With "Delirium", director Lamberto Bava continues to follow in the footsteps of his legendary father Mario Bava, by making a film that is related to his father's hit "Blood and Black Lace". As that film took place in the world of fashion modeling, as does "Delirium", except without the fashions...
In the film, buxom (to say the very least) Italian star Serena Grandi plays Gioia, a former nude model who is now the owner of "Pussycat" Magazine. (Can I say that here?) (Apparently, she inherited the magazine from her late husband.) All is well until someone begins to murder the magazine's models. To make matters worse, the killer photographs the corpses in front of a giant poster of Gioia. As the body count mounts, it becomes apparent that the killer is moving in on Gioia. But who can the killer be?
As with most of Lamberto Bava's films (except for duds like "Devilfish". I mean, have you seen "Devilfish"?), "Delirium" moves along at a nice pace. The first murder happens almost immediately, and the ones that follow are sprinkled liberally throughout the movie. And, as luck would have it, the movie never misses an opportunity to have a model shed her clothes! Bava does add an interesting touch, by allowing the viewer to see the killer's distorted take on reality. This makes the first killing very memorable.
The story isn't very original, and the ending (as is typically the case in giallo) doesn't make much sense. (We never learn exactly why the killer has been killing.) Although, I must admit, I was a sucker for the film's red-herrings. Another giallo standard that is featured here is a certain level of depravity, as Gioia is tormented by her wheelchair-bound neighbor.

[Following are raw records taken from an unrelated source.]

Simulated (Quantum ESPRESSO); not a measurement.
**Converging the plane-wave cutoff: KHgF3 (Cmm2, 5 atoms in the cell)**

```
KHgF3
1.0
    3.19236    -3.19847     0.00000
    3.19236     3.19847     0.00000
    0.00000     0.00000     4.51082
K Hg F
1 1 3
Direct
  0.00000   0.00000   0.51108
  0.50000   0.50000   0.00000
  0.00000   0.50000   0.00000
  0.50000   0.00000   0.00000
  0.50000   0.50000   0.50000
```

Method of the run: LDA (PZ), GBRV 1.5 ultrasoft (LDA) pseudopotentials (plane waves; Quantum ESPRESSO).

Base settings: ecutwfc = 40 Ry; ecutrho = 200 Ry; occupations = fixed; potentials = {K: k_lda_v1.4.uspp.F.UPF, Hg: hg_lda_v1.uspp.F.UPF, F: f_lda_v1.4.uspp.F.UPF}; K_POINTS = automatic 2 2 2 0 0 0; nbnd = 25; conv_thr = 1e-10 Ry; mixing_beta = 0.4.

Bava has wisely filled the cast with faces that will be familiar to fans of the genre. Aside from Ms. Grandi (who also appeared in Joe D'Amato's "Antropophagous") and her big talent(s), the film features Argento regular Daria Nicolodi; David Brandon from Michel Soavi's "Stagefright"; and George Eastman AKA Luigi Montefiori, a man can't seem to say no to Joe D'Amato, no matter what he's asked to do. This veteran cast adds an extra layer of polish to the film and makes it all the more fun for giallo fans.
"Delirium" brings nothing new to the giallo genre (that would actually be quite a feat), but it is a good example of how these films mix sex and violence.
"Delirium" stabs its way onto DVD courtesy of the Shriek Show arm of Media Blasters. The film has been letterboxed at 1.85:1 and is enhanced for 16 x 9 TVs. The image here is surprisingly clear, and for the most part, free from grain. There are some minor defects from the source material, but these shouldn't interfere with the viewing experience. Gioia wears several colorful outfits in the film, and those colors come across quite well here. The image is slightly dark at times, but otherwise, this is a good transfer.
The "Delirium" DVD offers a Dolby Digital Mono soundtrack. This track provides clear dialogue (except for the fact that I thought the main characters name was "Gloria"), but there is a frightful amount of hissing and popping on this track. It literally sounds like the audio track is on vinyl. The popping is so loud at one point, my wife thought that someone was in our house! Despite this problem, the track is well-balanced, showing no distortion and no instances where the dialogue is drowned out.
It seems that Media Blasters always tries to add a little something to their releases, and Delirium is no exception. We start with three interviews with director Lamberto Bava (12 minutes) and actors George Eastman (8 minutes) and David Brandon (12 minuntes). Here, they discuss their memories of working on "Delirium"...or should I say attempt to discuss their memories, as none of them have anything incredibly specific to say about the film. Bava discusses his career, Eastman says "North Carolina" (which totally threw me for a loop) and Brandon rambles. These interviews are interesting, but they don't yield a great deal of information.
Next up is a text essay by director Scooter McCrae entitled "Inside Delirium". This brief read takes an inside look at the film. This is followed by text bios for Brandon, Eastman, Bava, Grandi, and Nicolodi. The extras are rounded out by a still gallery which contains 11 images.
In his interview, director Lamberto Bava discusses the fact that "Delirium" is shown on Italian TV a great deal, as it's not to frightening or violent. That's a good way to describe the film. Think of this as "giallo lite". It has all of the familiar trappings of the genre, and may be a good starting place for those who aren't ready for "Deep Red".